Classic car show in Bangor invites reminiscence

Posted Sept. 11, 2010, at 6:44 p.m.
Bob Seekins of Searsport dusted off a 1946 Chevrolet Pickup owned by his friends Richard and Joyce Stevens of Searsport. Next to him (on right) was a  1931 Graham Prosperity 56 belonging to Gerald Michaud of Limestone. These vehicles were some the scores of vintage and late model autos on display at the Third Annual Bangor Car Show &quotWheels on the Waterfront" Saturday, Spet. 11, 2010. BANGOR DAILY NEWS PHOTO BY JOHN CLARKE RUSS
BDN
Bob Seekins of Searsport dusted off a 1946 Chevrolet Pickup owned by his friends Richard and Joyce Stevens of Searsport. Next to him (on right) was a 1931 Graham Prosperity 56 belonging to Gerald Michaud of Limestone. These vehicles were some the scores of vintage and late model autos on display at the Third Annual Bangor Car Show "Wheels on the Waterfront" Saturday, Spet. 11, 2010. BANGOR DAILY NEWS PHOTO BY JOHN CLARKE RUSS

BANGOR, Maine — John Whitten drove to Bangor from his home in Harrington on Saturday, looking for a trip down Memory Lane.

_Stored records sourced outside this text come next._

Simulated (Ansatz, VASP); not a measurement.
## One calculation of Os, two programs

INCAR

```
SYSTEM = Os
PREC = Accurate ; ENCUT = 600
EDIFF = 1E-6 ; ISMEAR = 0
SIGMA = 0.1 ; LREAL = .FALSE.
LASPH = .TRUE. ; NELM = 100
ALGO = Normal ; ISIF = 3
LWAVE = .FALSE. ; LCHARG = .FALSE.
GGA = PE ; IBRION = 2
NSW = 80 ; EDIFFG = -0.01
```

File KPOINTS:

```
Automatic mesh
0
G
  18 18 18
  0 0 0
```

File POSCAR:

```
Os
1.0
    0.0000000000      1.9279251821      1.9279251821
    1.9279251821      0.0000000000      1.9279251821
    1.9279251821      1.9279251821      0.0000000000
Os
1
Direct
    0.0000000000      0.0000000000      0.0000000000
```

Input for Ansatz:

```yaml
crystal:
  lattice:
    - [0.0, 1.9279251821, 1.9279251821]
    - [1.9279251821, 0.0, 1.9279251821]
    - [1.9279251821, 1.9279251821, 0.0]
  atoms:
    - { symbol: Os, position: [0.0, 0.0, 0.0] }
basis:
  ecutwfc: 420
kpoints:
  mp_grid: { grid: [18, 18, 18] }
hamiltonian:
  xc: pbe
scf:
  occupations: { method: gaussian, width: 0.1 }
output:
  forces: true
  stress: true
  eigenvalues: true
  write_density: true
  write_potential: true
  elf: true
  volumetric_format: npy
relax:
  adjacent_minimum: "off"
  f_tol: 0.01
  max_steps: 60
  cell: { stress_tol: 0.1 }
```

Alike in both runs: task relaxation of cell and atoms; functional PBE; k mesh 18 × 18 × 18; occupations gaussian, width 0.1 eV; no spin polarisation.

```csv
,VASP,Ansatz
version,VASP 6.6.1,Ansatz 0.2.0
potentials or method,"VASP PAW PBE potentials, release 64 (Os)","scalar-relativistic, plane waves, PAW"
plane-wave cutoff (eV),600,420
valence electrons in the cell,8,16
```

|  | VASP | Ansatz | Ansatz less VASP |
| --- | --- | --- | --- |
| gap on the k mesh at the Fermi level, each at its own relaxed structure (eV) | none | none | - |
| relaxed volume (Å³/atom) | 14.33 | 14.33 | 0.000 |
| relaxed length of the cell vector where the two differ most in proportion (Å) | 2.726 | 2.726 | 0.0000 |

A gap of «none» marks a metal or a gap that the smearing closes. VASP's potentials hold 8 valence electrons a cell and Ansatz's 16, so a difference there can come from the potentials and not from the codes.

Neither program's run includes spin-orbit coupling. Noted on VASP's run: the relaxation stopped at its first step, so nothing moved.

He didn’t find quite what he was looking for at the “Wheels on the Waterfront” classic car show, but it was still well worth the drive, he said.

“I’ve been looking for a ’52 Chevy Custom Sedan,” said Whitten, who is 67. His family owned one of the big cars the whole time he was growing up. “I went to college in it,” he said on Saturday afternoon, as the crowds from the car show were dissipating.

But when Whitten graduated in 1965, the Chevy drifted out of family ownership.

“I had a Shelby Mustang on order, but it was going to take too long to get,” he said. “So I picked up a 1962 Thunderbird. It had a swing-away steering wheel and a great big engine.”

The Ford T-bird also came with some built-in problems.

“People used to say Ford stands for ‘Figure on Repairs Daily,’” Whitten cracked. “But I kept that car until 1986 and then I sold it because I couldn’t get fuel for it anymore.” That’s because federal environmental regulations did away with the leaded gas the Thunderbird required.

His favorite vehicle at the show? A wood-paneled 1956 Chevy Nomad wagon.

Whitten was one of hundreds of people who flocked to the 2010 car show on the Bangor Waterfront to reminisce about their early automotive loves, to admire the handsome restorations and fanciful customizations of the classic vehicles, and to daydream about owning one of the gleaming showpieces on display.

The event featured more than 300 cars, trucks and motorcycles, most in spectacular show condition. Antiques from the 1920s and 1930s, beach wagon classics from the ’50s and ’60s, souped-up muscle cars and low-riders — there was something for everyone. There were groupings of popular Camaros, Corvettes and Mustangs as well as two-wheel- and four-wheel-drive pickups.

The car show was set up on the green grass of the expansive waterfront park, sandwiched in time between Friday night’s sold-out Alan Jackson concert and a performance Saturday night by eclectic indie-folk performer Jason Mraz, who is beginning a national tour with his Bangor appearance.

Many families attended the car show. Jamie Williamson of Orrington brought her two youngsters, Everett, who is almost 4, and Amber, who is 6.

“They like cars, they like trucks, so we thought we’d come over and take a look at them,” Williamson said. Everett seemed too overwhelmed to speak, but Amber said she especially liked a lime-green Studebaker pickup truck, year unknown.

Alone in its “rat rod” class, the work-in-progress 1952 Chevrolet Delivery sedan owned by Teresa Maybury of Brewer attracted a lot of attention.

“The girls want to know when it’s going to be pretty, but the guys like seeing the welds and the work,” she said.

The sedan had been put out to pasture about 40 years before Teresa Maybury and her husband, Mark, hauled it out of the woods in Kenduskeag. Shortened, lowered, welded, primer-ed and unlovely, the hulking sedan is legal to drive and has made the circuit of local and regional car shows this summer, attracting crowds wherever it goes, Maybury said.

“We drove it to Moncton [New Brunswick] in July,” she said proudly. “It hasn’t been trailered since we brought it home.”

Attendance numbers at the third annual car show were not immediately available Saturday afternoon.